Suunto D6 in full panic mode (part I)

On the second dive we did at Doodles during our trip to Ponta do Ouro, something happened that caused my dive profile to look like this (click on the image to embiggen):

Profile (from MacDive) of a dive at Doodles
Profile (from MacDive) of a dive at Doodles

Fortunately that something was not me falling down an 89 metre deep hole in the ocean floor whilst breathing off a 12 litre cylinder of air, 45 minutes into a dive. It was something going wrong with (we think) the pressure sensor of my Suunto D6 dive computer. I have had the computer for a few years, and apart from the compass appearing to have packed up, it has been a fantastic device.

The first inkling of trouble that I had was when the computer started beeping at me, and when I looked down to see what was up, it said we were at 89 metres. Sunlight was falling on me, so I thought this unlikely. I checked with Christo, and he didn’t think we were that deep either. Nor did his computer. Fortunately I had been diving with a group for a few days, and we were well within our decompression limits at a depth of 14-15 metres. Losing the computer three quarters of the way through a dive wasn’t the disaster it could have been.

I took this picture shortly after the beeping started. The display at the top of the screen shows that the computer is reading 76.7 metres. The maximum depth of 89.0 metres shows at the bottom left. The bottom right shows the oxygen partial pressure, at 1.9. This is greater than the 1.2 limit that I have set for myself inside the computer. The computer thinking that I had rapidly exceeded the maximum PPO2 is probably the initial cause of the beeping I heard.

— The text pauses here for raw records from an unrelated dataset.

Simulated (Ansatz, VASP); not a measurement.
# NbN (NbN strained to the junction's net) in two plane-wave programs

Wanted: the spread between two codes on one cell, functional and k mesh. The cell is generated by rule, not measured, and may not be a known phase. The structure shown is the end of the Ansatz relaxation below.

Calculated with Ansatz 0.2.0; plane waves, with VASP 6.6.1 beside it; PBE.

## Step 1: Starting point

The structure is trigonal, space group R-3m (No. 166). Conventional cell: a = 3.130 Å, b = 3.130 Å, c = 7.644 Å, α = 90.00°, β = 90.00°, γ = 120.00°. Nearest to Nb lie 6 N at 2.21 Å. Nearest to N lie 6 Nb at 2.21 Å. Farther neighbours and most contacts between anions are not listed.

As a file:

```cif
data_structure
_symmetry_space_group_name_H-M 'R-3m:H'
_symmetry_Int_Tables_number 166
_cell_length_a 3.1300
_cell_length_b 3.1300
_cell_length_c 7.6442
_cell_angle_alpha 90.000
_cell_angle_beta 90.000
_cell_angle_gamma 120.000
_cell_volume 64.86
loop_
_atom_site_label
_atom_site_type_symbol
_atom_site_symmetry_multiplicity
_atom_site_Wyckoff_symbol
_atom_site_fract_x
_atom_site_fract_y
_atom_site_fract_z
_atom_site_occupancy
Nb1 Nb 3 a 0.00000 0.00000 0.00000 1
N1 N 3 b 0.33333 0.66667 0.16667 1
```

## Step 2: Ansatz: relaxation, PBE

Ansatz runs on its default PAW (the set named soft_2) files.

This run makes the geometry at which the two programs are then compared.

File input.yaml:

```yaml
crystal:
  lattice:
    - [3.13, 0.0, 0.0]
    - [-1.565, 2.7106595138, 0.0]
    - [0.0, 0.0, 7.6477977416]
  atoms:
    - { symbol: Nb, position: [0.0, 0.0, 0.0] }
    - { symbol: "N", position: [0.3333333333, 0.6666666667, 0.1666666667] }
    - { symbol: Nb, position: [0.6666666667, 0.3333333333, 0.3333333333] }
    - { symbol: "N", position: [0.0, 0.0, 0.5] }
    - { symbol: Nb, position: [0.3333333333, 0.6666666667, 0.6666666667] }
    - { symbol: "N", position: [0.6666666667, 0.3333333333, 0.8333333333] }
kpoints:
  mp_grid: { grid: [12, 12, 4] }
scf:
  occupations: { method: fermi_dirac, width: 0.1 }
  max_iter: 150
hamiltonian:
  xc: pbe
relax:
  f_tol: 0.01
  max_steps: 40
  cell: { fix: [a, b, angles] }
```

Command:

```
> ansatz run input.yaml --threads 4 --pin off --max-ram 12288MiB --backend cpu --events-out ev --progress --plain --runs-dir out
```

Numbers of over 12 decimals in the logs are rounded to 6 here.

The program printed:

Suunto D6 showing 76.7 metres' depth
Suunto D6 showing 76.7 metres’ depth

In the middle of the screen you can see a large number 8.0, which is the depth to which the computer wants me to ascend in order to do a decompression stop. Next to that number is an arrow below two horizontal lines, and the number 35. This is how long I should stop at 8 metres in order to fulfil the calculated decompression obligation.

The D6 thinks we have ascended to 47 metres now
The D6 thinks we have ascended to 47 metres now

After a few minutes (I was actually busy ending my dive with a 5 metre safety stop) the computer believed I had ascended to 47.3 metres. By that stage it wanted me to go to 11 metres for a 45 minute stop. When I surfaced after about 60 minutes of dive time, the computer stayed in dive mode, thinking that I was still at a depth of about 35 metres. It continued registering a slow, quite smooth ascent for another hour and a half, as seen in the dive profile above.

The computer was still very grumpy when it took itself out of dive mode in a mug of warm water in the bathroom of Planet Scuba, while we were eating a post-dive lunch. The ascent profile it registered did not fulfil the calculated decompression obligations, and it showed that I had violated my decompression ceiling (either by taking too long to ascend to start the stops, or by not spending enough time at the stop depth).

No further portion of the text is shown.